Carbon nanotubes grown on newsprint
26 Nov 2019
Your old copies of Lab News may still have some unexpected uses in the lab…
Researchers have successfully grown carbon nanotubes in the lab on stacks of old newspapers.
The unusual method, outlined by Swansea University and Rice University researchers in MDPI Journal C, could cut costs of preparing surfaces for mass manufacture of carbon nanotubes.
Lead researcher Bruce Brinson said: "Newspapers have the benefit of being used in a roll-to-roll process in a stacked form making it an ideal candidate as a low-cost stackable 2D surface to grow carbon nanotubes."
The research team used raw carbon soot on kaolin sized paper. After chemical vapour deposition, the soot was found to consist primarily of carbon nanotubes and bi-layer graphene in the form of collapsed nanotubes.
Only newspapers produced with sizing made from kaolin resulted in CNT growth, the researchers found.
Carbon nanotubes, or CNTs, are cylindrical molecules that consist of rolled-up sheets of single-layer carbon atoms, or graphene. CNTs have applications in flexible electronics, water filtration, antennas for 5G networks and energy storage.
Co-author Varun Shenoy Gangoli said: "Many substances including talc, calcium carbonate and titanium dioxide can be used in sizing in papers which act as a filler to help with their levels of absorption and wear.

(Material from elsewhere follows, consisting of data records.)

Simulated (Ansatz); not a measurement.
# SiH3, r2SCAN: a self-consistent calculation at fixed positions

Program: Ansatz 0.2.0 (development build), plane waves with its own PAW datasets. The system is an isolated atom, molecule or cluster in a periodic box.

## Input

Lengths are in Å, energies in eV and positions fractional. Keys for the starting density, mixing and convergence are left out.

“However it was our observation that kaolin sizing, and not calcium carbonate sizing, showed us how the growth catalyst, which in our case was iron, is affected by the chemical nature of the substrate."
While we await a response from our printers regarding the suitability of Lab News in CNT experiments, Professor Andrew R. Barron at the University of Swansea told us that some glossy magazines might also work.